Israeli Parliament Building

January 1st 2015

Less than a year after Israel became a state in 1948, the Knesset, Israel’s parliamentary house, convened for the first time as an official arm of the Israeli government, replacing two previous bodies that acted as legislative arms of the Zionist leadership in Israel. The term Knesset comes from the Hebrew word meaning assembly. The ancient Knesset was a body of 120 religious scholars who operated in ancient Israel. The modern Knesset also has 120 elected members, called MKs or Members of Knesset.

The Knesset’s permanent home is in the western Jerusalem neighborhood of Givat Ram – near the Israeli Supreme Court, the Jewish National Library, the Israel Museum and other government offices. For close to two decades prior to the current Knesset building’s completion in 1966, the Knesset met in several alternate locations in Jerusalem and in Tel Aviv.

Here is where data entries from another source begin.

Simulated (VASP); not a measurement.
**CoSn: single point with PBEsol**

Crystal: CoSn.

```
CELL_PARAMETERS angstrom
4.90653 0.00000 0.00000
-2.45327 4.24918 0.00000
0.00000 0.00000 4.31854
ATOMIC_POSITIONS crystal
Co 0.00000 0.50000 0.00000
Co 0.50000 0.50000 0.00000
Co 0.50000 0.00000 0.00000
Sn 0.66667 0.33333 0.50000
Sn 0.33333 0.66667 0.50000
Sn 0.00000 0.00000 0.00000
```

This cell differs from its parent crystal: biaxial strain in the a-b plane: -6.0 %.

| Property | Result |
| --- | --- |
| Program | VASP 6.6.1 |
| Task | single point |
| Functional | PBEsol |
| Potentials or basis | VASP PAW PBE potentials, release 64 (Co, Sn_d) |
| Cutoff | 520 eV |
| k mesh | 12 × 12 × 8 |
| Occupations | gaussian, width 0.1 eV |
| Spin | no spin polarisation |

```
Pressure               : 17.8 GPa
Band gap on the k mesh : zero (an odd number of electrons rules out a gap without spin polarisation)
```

Highlights of a visit to the Knesset include viewing Israel’s original Declaration of Independence, the Knesset Committee Rooms, the Plenary Chamber where the full Knesset meets and the Chagall Hall, designed by artist Marc Chagall and the location of official state receptions. Of special interest are the 12 floor mosaics and the three large, colorful tapestries in the Chagall Hall. The tapestries were designed to represent the story of the Jewish people, and their symbols range from biblical images to the Holocaust.

General guided tours of the Knesset are held each weekday from Sunday to Thursday. Representing the primary languages of Israel’s citizens, tours are available in English, Hebrew, Arabic, French, Spanish, German, Russian and Amharic. The guided tours last for approximately one hour. Specialized tours focusing on the art and photography in the Knesset building, the architecture of the Knesset and the parliamentary work of the Knesset are also available. Visitors must bring their passports to join an organized tour. Select Knesset sessions are open to the public.

The Knesset Archaeology Park is open to all visitors without a guide. Artifacts from previous archeological digs in Jerusalem, labeled with information about their backgrounds and history, include articles from the Second Temple Period, the Late Roman Period, the Byzantine Period, the Islamic Period, the Crusader Period and the Period of the Ottoman Empire.